Re: Parallel tuplesort (for parallel B-Tree index creation)

From: Peter Geoghegan <pg(at)heroku(dot)com>
To: Robert Haas <robertmhaas(at)gmail(dot)com>
Cc: Heikki Linnakangas <hlinnaka(at)iki(dot)fi>, Pg Hackers <pgsql-hackers(at)postgresql(dot)org>, Corey Huinker <corey(dot)huinker(at)gmail(dot)com>, Thomas Munro <thomas(dot)munro(at)enterprisedb(dot)com>
Subject: Re: Parallel tuplesort (for parallel B-Tree index creation)
Date: 2017-01-03 23:53:59
Views: Raw Message | Whole Thread | Download mbox
Lists: pgsql-hackers

On Tue, Dec 20, 2016 at 5:14 PM, Peter Geoghegan <pg(at)heroku(dot)com> wrote:
>> Imagine a data structure that is stored in dynamic shared memory and
>> contains space for a filename, a reference count, and a mutex. Let's
>> call this thing a SharedTemporaryFile or something like that. It
>> offers these APIs:
>> extern void SharedTemporaryFileInitialize(SharedTemporaryFile *);
>> extern void SharedTemporaryFileAttach(SharedTemporary File *, dsm_segment *seg);
>> extern void SharedTemporaryFileAssign(SharedTemporyFile *, char *pathname);
>> extern File SharedTemporaryFileGetFile(SharedTemporaryFile *);
> I'm a little bit tired right now, and I have yet to look at Thomas'
> parallel hash join patch in any detail. I'm interested in what you
> have to say here, but I think that I need to learn more about its
> requirements in order to have an informed opinion.

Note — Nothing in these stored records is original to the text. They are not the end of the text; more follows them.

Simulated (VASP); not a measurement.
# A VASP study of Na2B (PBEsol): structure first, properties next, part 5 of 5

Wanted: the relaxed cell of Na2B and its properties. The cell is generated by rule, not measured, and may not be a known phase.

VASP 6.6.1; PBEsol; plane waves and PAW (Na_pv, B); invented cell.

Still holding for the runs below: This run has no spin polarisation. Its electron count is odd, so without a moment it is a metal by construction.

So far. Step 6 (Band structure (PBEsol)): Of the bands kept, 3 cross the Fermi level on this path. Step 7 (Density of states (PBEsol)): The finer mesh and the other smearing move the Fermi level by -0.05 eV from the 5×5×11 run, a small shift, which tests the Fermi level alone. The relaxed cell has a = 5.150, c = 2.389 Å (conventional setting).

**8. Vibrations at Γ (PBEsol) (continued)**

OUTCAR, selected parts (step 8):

Attached is V7 of the patch. The overall emphasis with this revision
is on bringing clarity on how much can be accomplished using
generalized infrastructure, explaining the unification mechanism
coherently, and related issues.

Notable changes

* Rebased to work with the newly simplified logtape.c representation
(the recent removal of "indirect blocks" by Heikki). Heikki's work was
something that helped with simplifying the whole unification
mechanism, to a significant degree. I think that there was over a 50%
reduction in logtape.c lines of code in this revision.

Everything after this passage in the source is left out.